The investigations targeted 442 companies with more than 3.6 billion baht in circulation in 46 locations across the country, said Pol Lt Gen Jirabhop Bhuridej, commissioner of the Central Investigation Bureau (CIB).
The police anti-economic crime division, a unit of the CIB, took part in the operation along with officials from the Department of Business Development (DBD) at the Ministry of Commerce, he said.
A total of 1,014 people were detained, including 714 Thais, 258 Chinese, 21 Malaysians, four Cambodians, four Vietnamese, three Britons, three Germans, two Japanese, two Myanmar nationals, one American, a Singaporean and one Kazakhstan national.
Pol Lt Gen Jirabhop said several of the businesses were registered by Thais who were proxies of foreign citizens, despite the businesses being reserved exclusively for Thai nationals.
These companies had property assets valued at 254 million baht, with confiscated documents showing that they had hired law or accounting firms to handle their registration.
Authorities also uncovered warehouses storing products, many of which were prohibited for import, and discovered some businesses involved in currency trading, said the CIB chief.
Some of the others were registered as fronts to launder money without doing any business, said Pol Lt Gen Jirabhop.

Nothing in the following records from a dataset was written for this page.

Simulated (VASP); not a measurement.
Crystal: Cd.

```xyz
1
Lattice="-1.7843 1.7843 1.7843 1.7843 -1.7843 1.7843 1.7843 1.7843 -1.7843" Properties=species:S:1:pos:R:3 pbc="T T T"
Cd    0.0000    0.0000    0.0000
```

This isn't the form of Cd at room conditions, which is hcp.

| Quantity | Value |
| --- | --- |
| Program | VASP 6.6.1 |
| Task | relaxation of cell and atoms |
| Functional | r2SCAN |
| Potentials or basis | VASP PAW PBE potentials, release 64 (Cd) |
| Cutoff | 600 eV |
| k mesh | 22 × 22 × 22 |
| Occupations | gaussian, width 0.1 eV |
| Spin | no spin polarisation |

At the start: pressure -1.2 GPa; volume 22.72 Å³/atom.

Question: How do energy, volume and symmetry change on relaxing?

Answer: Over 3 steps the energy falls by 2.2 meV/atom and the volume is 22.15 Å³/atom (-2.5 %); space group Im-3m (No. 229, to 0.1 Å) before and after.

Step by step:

Deputy Commerce Minister Napintorn Srisanpang said the joint operation followed an agreement by the police and the DBD in early November to investigate Thai nominees
He urged Thai nationals acting as proxies to come forward and report to authorities to earn themselves a chance to be treated as witnesses. He said any lawyers or accountants involved would be reported to professional regulatory bodies.
Deputy police chief Thatchai Pitaneelabutr said the use of Thai proxies has harmed the economy and posed a threat to national security, especially when these firms are operated by call-centre or drug gangs.